Paragon attempted to evict tenants over laundry habits

Photo Credit: iStock

In 2015, a property management company called Paragon Real Estate Group tried to evict two dozen tenants from a single-room occupancy hotel in San Francisco for hanging laundry outside the building, Grist reported. The same year, AB 1448 passed, protecting the right of all Californians to hang their laundry outdoors, no matter what any landlord or HOA says.

Prior to 2015, California already had laws explicitly protecting the "right to dry," according to Grist. However, that right didn't extend to tenants in multi-family buildings and trailer parks, as well as anyone living in an HOA. In those cases, the management had the power to forbid hanging up clothes, which is exactly what Paragon did.

Tenants continued drying their laundry outside windows and on fire escapes, as they'd always done before Paragon bought the building in 2013, Grist reported. So the company started handing out eviction notices. The tenants responded with a protest, waving T-shirts that said, "Hanging laundry is not a crime."

At the same time, Grist reported that Laura Shafer had spent the last several years pushing for an update to state law to protect the right to dry clothing outdoors for all residents. With her help, Patty López, a member of the California State Assembly, introduced AB 1448.

Existing laws in Vermont and New Hampshire protected all solar devices, including solar panels, water heaters, and clotheslines, Grist explained. AB 1448 made California's laundry laws similar and now applies to all residents of the state, including renters and those living in HOAs, so long as they meet certain requirements, such as not interfering with "reasonable rules," safety, and maintenance. 

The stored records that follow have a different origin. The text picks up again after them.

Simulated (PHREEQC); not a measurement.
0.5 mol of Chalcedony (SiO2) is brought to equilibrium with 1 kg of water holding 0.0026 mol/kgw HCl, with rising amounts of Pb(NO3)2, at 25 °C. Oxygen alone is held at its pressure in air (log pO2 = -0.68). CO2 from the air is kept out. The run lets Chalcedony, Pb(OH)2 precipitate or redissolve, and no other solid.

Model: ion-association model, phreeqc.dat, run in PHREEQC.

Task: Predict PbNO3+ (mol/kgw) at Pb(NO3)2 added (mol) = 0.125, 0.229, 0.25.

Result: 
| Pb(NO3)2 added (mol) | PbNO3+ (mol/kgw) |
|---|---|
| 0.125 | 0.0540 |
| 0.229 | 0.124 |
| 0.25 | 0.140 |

The move aimed to save residents a lot of money, as California's sunny climate provides plenty of free energy for drying clothes and powering solar panels. Meanwhile, cutting down on electricity use from other sources helps reduce pollution.

According to the California Legislature, the bill passed in October 2015 and took effect in 2016.

"It's getting hotter and drier in California. We need this," Shafer told Grist. "The clothesline is such a lovely little appliance. If only everyone would use it."